For all the staged “hugging” photo-ops and blithering about “kindness”, the Ardern government has a disturbing predilection for some very rough trade.
“Posh people love crims”, Australia’s notorious Chopper Read once observed. The Ardern government seem to really love violent gangs.
The Ardern government’s incomprehensible decision to hand over millions to the Mongrel Mob to run a drug rehab program reads like an episode of Breaking Bad, where meth-peddler Jesse Pinkman infiltrates a rehab program in order to get closer to potential clients.
But that’s far from the only incomprehensible decision by the Ardern government when it comes to violent gang members. In 2019, it was revealed that Ardern’s Royal Commission of Inquiry into Abuse in Care (a copy-cat, it seems, of Australian PM Julia Gillard’s own Royal Commission) appointed the Mongrel Mob’s Harry Tam to a key role.
It’s as if Breaking Bad’s psychotic Tuco Salamanca was put in charge of a women’s shelter.
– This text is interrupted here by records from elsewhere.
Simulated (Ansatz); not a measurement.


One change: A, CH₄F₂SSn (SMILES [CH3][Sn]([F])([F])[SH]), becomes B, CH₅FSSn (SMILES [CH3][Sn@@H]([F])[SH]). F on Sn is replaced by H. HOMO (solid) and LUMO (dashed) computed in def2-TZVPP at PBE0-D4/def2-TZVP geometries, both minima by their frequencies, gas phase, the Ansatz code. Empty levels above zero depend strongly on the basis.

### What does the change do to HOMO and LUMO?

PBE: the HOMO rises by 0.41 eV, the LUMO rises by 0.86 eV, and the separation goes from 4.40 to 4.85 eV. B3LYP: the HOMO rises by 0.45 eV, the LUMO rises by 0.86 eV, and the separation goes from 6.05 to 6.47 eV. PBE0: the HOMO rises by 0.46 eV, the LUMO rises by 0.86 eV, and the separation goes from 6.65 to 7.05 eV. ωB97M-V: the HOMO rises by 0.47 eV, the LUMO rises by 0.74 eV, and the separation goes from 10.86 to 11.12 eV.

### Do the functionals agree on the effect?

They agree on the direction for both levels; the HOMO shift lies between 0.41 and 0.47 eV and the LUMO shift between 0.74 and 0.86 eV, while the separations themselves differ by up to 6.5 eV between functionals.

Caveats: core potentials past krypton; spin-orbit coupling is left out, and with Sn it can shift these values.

A high-profile former Dunedin gang member with a domestic violence conviction is playing a key role within the Royal Commission of Inquiry into state abuse, despite one woman going to police over safety fears.
Maori justice campaigner Paora Moyle has broken her silence, saying two women, including a state abuse survivor, approached the Commission in recent months to express fears over Mongrel Mob member Harry Tam’s behaviour.
This was not just a case of a fox being put in charge of the hen house: it was the fox being given the name and current whereabouts of every one of the chickens.
Mr Tam was appointed to the key position of director of policy and research at the beginning of the year, providing leadership and management support with the inquiry’s secretariat team.
He was subsequently given another pivotal job of further shaping the Commission’s make-up and direction, when Mr Tam was made facilitator of the inquiry’s Survivors Advisory Group and given authority to weigh up applications to choose its 20 members. The role of the group is to help direct the Commission’s work.
Paora Moyle said Mr Tam’s key portfolios within the Commission had allowed him access to survivors’ personal information and believed giving him broad-ranging input into the inquiry process was “irresponsible and untenable”.
It’s not as if the Commissioners could have been unaware of his record.
One of those with safety concerns was Mr Tam’s former long-term partner Charlotte Mildon, who recently separated from the former government advisor.
The Hawke’s Bay woman emailed the secretariat’s executive director Mervin Singham, alerting him to Mr Tam making her feel unsafe by entering her bedroom at night, behaviour she regarded as “an example of Mongrel Mob stand-over tactics”. She took to social media last month to highlight her claim.
Mr Tam had been previously issued with a Police Safety Order to stay away from Ms Mildon for four days after a domestic incident, reported to police in July 2017.
He was also convicted in 1994 of assaulting his wife and was sentenced to three months’ periodic detention and six months’ supervision.
Tam was also given the opportunity to appoint other members of the advisory group. His choices were curious, to say the least.
One of those appointed was Rangi Wickliffe, convicted in 2015 for falsely claiming he shot dead Douglas Witere in April 2014 in the hope he would receive $100,000 from the real culprit, Troy McHugh. Another choice was former Papamoa community patrol volunteer, Gregory Molony, who in 2013 was convicted for impersonating a police officer while trying to find a female escort.
Otago Daily Times
Eventually, a measure of sanity prevailed.
A high-profile gang member has been stood down from his role within the Royal Commission of Inquiry into historic state abuse months after multiple allegations of domestic violence were raised.
Stuff
It shouldn’t have taken his victims going to the media to get a violent gang leader thrown off such a sensitive, government-funded role.
It also beggars belief that the Ardern government, having been caught out once, was still sneakily determined to throw millions more taxpayer’s money at the leader of a criminal gang.
Harry Tam boasts that Jacinda Ardern trusts him — New Zealanders need to ask themselves if they trust a government that constantly rewards gang leaders with cushy jobs and millions of dollars of taxpayer’s money.